India’s Iconic "Living Root Bridges" Considered For UNESCO World Heritage Status


Katy Evans

Katy is Managing Editor at IFLScience where she oversees editorial content from News articles to Features, and even occasionally writes some.

Managing Editor

living root bridge

The incredible living root bridges have been made by the indigenous Khasi tribal communities for centuries. Image credit: SurabhiArtss/

No, the image above isn’t a movie still from the latest jungle-plundering adventure by The Rock, Sandra Bullock, or even Harrison Ford himself. These are India’s iconic “living root bridges” – and they’ve just been put forward to UNESCO for potential World Heritage Status.  

Found in the state of Meghalaya in northeast India, the bridges – a type of suspension bridge formed of living roots manipulated to grow over bamboo scaffolding – can take decades to create. As pretty as they look, they are vital for travel and transport through dense, wet jungles.


The Jingkieng Jri, as they are locally known, have been grown by Indigenous Khasi tribal communities for centuries. When your home is mountainous, full of waterfalls, ravines, and rivers, you have to get creative about how best to travel around – and in a treacherous, dense jungle, sometimes the ground is not the best route.

These living bridges are made from bamboo structures stretched across a river and the roots of rubber trees (Ficus elastica) that are teased and encouraged by humans to grow around the bamboo, creating a strong mesh that, incredibly, can carry up to 50 people at a time and even people on horseback.

living land bridge
Image credit: dhritipurna/ 

“I am thrilled to announce that our 'Jingkieng Jri: Living Root Bridge Cultural Landscapes of Meghalaya' has been included in the @UNESCO World Heritage Site tentative list,” tweeted cabinet minister for Meghalaya, James Sangma.

“The living root bridges not only stand out for their exemplary human-environment symbiotic relationship but also focus on their pioneering use for connectivity and resilience, and the need to adopt sustainable measures to balance economy and ecology.”
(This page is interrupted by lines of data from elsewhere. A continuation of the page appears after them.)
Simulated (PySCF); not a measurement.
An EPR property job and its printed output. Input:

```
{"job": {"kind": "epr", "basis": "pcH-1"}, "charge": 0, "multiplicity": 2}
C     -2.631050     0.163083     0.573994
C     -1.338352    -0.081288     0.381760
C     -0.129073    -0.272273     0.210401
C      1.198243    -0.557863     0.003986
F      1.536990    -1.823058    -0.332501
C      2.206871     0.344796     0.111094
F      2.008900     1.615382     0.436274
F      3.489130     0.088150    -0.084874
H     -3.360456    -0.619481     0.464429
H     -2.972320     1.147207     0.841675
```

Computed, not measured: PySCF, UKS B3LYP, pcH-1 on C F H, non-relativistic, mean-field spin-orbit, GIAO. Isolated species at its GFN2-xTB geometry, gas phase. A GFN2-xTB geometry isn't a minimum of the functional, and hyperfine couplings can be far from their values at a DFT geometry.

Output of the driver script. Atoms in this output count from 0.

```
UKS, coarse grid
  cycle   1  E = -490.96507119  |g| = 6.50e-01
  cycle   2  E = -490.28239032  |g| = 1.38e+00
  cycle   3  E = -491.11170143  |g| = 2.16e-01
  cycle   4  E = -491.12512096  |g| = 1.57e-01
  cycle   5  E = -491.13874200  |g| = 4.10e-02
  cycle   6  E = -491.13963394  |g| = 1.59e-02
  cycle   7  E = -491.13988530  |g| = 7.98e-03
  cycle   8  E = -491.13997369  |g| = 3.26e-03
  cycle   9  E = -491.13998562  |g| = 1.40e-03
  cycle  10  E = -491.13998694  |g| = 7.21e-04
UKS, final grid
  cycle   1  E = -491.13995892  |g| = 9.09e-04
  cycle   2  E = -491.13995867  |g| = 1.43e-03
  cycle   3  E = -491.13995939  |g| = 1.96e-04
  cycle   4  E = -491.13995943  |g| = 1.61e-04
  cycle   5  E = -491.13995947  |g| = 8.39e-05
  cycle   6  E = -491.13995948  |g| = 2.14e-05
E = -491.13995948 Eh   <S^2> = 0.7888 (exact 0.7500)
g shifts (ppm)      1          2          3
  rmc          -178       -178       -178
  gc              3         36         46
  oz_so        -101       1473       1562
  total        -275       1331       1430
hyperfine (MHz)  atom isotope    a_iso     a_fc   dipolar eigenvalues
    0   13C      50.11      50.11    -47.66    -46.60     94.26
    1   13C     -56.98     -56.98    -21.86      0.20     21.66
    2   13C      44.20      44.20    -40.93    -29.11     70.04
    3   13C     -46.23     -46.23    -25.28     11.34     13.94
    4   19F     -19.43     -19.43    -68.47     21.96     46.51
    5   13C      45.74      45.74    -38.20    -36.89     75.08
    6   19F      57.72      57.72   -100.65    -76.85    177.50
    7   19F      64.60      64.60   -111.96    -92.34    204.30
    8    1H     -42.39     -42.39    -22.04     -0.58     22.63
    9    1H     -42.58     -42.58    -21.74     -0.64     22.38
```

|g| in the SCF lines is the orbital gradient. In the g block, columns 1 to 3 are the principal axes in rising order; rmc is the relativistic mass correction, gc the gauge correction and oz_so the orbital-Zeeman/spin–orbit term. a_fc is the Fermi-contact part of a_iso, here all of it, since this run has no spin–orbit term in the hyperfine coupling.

Placing the bridges on UNESCO's "tentative list" is the first step toward submitting them for consideration for World Heritage Status, given to places of "Outstanding Universal Value to Humanity" to be protected for future generations to appreciate and enjoy.  

"Grown by Indigenous Khasi tribal communities, these structural ecosystems have performed in extreme climatic conditions for centuries, and encapsulate a profound harmony between humans and nature," UNESCO describes them. "The underlying knowledge and skill has evolved through generations and continues to be practiced today, affirming its exceptional value and relevance."